On my list of blog posts to write was a response to Daron Acemoglu and James Robinson’s argument that Hitler’s economic policy was really a form of Keynesianism.
But, instead, I will outsource this one to Brad DeLong:
The question of what technocratic interventions work best–pegging the price of gold, constant reserve stock, stable money growth rule, lender of last resort, nominal GDP targetting, automatic stabilizers, deposit guarantees, expansionary fiscal policy at the zero nominal lower bound–is not a question of values and goals, but rather a pragmatic question of what works, of what macroeconomic policy is properly “neutral” rather than deflationary. And that is an empirical-technocratic question, rather than a value-philosophical one.

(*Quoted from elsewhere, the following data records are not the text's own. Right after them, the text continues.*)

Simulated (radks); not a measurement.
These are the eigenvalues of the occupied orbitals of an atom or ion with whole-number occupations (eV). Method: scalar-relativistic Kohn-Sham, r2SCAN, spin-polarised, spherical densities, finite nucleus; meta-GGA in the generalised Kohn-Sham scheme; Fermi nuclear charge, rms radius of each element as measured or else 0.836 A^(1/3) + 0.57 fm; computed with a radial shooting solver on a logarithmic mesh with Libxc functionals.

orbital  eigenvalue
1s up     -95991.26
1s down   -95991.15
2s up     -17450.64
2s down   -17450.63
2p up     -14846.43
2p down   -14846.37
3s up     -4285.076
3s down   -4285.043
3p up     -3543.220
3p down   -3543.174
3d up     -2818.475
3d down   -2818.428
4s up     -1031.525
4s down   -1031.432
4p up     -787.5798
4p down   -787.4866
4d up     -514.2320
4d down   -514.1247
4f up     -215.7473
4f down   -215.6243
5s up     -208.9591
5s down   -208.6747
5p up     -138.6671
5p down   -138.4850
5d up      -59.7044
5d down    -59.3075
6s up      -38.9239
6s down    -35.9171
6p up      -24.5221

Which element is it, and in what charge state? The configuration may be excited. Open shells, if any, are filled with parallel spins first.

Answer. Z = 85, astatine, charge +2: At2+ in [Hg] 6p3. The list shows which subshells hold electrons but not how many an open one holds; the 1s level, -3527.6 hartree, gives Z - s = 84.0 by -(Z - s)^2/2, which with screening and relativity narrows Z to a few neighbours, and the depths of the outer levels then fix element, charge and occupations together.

But, even so, right here and right now both the policies of fiscal expansion in a depression advocated by John Maynard Keynes and the policies of massive quantitative easing in a depression recommended by Milton Friedman are strongly left-wing policies–not right wing ones. And, right here and right now, higher income and wealth inequality in our system of money-driven politics has strengthened the right. Thus I have a hard time reading Acemoglu and Robinson’s resort to Hitler as anything other than an attempt to divert attention away from these facts.
But why do they do this?
I think that, once one recognizes this fact that both Keynes and Friedman are to the activist left of even the left edge of today’s policy spectrum, one cannot then escape the conclusion that today the entire right wing and a good part of the center is simply not sane. The position of the right today is, in essence, that (a) because the top managements of highly-leveraged money-center banks were unable to understand or control their derivative books, (b) tens of millions of additional people must be doomed to poverty and unemployment, for (c) the market giveth and the market taketh away: blessed be the name of the market.
And this is simply nutso.
Our technologies, resources, and preferences are what they were in 2007, and high unemployment because we will not repair our magneto is a choice, and a disastrous one, and an insane one, and a right-wing one.
Acemoglu and Robinson, I think, want at some level to be thought of as Very Serious People, as part of the Bipartisan Center. They do, I think, fear that if they took those additional logical steps that they would find themselves dismissed as “shrill”–as like Paul Krugman and company.
So they try to avert their own–and everybody else’s–gaze from the fact that right now to be truly technocratic and nonideological is to be advocating policies that are left of the entire political structure.